Investment company Crest Financial has once again lashed out at Sprint’s proposed takeover of Clearwire, urging Clearwire’s management to shun the “coercive” terms.
Crest (Cerritos, CA, USA) owns a 5.1% stake in Clearwire (Bellevue, WA, USA) and claims to be the largest shareholder that is unaligned with Sprint.
The company is vehemently opposed to the deal, which would see Sprint (Overland Park, KS, USA) acquire full control of Clearwire, and last month hired proxy-solicitation firm D.F. King & Co. (New York City, NY, USA) to help it fight the planned takeover.
Sprint currently owns 50.8% of Clearwire and needs a majority of other Clearwire shareholders to back its $2.2 billion bid for the deal to proceed.
Under the terms of the deal, Sprint would also provide financing of up to $800 million that Clearwire could access in $80 million installments over a period of 10 months.
Clearwire has announced that it will hold a meeting on 21 May at which shareholders will be able to vote on the transaction.
“Clearwire’s crown jewel is its spectrum, and you, the Clearwire board, are letting Sprint seize it for a grossly inadequate price and through and unfair coercive process,” said David K. Schumacher, the general counsel for Crest, in a letter sent to Clearwire’s board this week.

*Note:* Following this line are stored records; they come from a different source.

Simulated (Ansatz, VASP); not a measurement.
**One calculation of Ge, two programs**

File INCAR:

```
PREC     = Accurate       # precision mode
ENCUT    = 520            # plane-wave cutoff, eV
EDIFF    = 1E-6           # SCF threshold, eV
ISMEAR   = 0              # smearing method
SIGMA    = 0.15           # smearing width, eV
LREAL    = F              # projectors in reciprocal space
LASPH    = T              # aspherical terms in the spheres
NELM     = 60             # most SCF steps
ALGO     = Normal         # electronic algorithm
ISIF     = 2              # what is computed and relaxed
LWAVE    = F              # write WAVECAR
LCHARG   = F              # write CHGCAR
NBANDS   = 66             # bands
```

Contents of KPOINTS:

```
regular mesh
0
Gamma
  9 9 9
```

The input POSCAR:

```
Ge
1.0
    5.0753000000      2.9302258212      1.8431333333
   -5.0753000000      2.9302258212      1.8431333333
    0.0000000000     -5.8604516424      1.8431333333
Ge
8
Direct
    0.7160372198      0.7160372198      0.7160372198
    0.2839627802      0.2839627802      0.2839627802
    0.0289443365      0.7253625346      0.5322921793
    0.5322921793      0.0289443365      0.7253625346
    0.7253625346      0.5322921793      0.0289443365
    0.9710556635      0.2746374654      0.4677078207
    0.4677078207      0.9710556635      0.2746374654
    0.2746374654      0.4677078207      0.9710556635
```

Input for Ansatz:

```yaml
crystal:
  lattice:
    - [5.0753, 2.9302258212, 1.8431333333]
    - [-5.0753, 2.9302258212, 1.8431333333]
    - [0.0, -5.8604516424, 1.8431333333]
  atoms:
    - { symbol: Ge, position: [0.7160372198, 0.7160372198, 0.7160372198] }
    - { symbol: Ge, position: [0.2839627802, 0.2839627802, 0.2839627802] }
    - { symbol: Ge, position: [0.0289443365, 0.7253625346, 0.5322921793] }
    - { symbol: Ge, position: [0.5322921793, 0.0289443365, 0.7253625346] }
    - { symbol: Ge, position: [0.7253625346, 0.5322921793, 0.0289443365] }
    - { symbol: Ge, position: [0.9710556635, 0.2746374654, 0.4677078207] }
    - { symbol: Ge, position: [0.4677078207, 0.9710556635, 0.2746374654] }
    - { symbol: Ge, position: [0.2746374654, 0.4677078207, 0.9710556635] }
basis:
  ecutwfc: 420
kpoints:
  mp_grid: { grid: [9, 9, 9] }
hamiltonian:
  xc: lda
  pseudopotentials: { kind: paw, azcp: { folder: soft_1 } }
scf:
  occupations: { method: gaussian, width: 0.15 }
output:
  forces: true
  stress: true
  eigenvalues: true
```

“By abandoning your independent build-out plans, tying yourself to Sprint, tightening the noose by taking Sprint’s coercive debt, crying wolf about potential insolvency and failing to take the lifeline offered by Crest … you have converted fair value for Clearwire into a super-premium for Sprint,” he added. “This offends, indeed defies, every tenet of fiduciary duty.”
Crest’s letter urges Clearwire’s board to consider alternative debt-financing offers from Crest and Aurelius Capital Management (New York City, NY, USA).
Earlier this month, hedge fund Aurelius offered financing of $80 million to Clearwire under a convertible debt-financing plan, while Crest has offered $240 million in debt financing.
Crest says the Clearwire board should also look at proposals from Verizon (New York City, NY, USA) and Dish Network (Meridian, CO, USA) to buy some of the operator’s spectrum.
“Instead of engaging with Dish on its offer to purchase spectrum, you dismissed it as ‘preliminary’ even as you rushed straight into Sprint’s headlock,” wrote Schumacher to Clearwire’s board. “You have acted at all times to deliver all the value of Clearwire not to its stockholders but to Clearwire alone.”
Crest’s letter came in the same week that Sprint reported first-quarter earnings, showing a narrowing of its loss to $643 million, from $863 million a year ago.
The operator grew revenues from $8.73 billion to $8.79 billion, beating analyst predictions, but registered 560,000 subscriber losses against expectations of 525,000.
While bidding for Clearwire, Sprint is the target of rival takeover bids from Softbank (Tokyo, Japan), which has offered to buy a 70% stake in the company for $20.1 billion, and Dish, which last week unveiled its own $25.5 billion offer for the operator.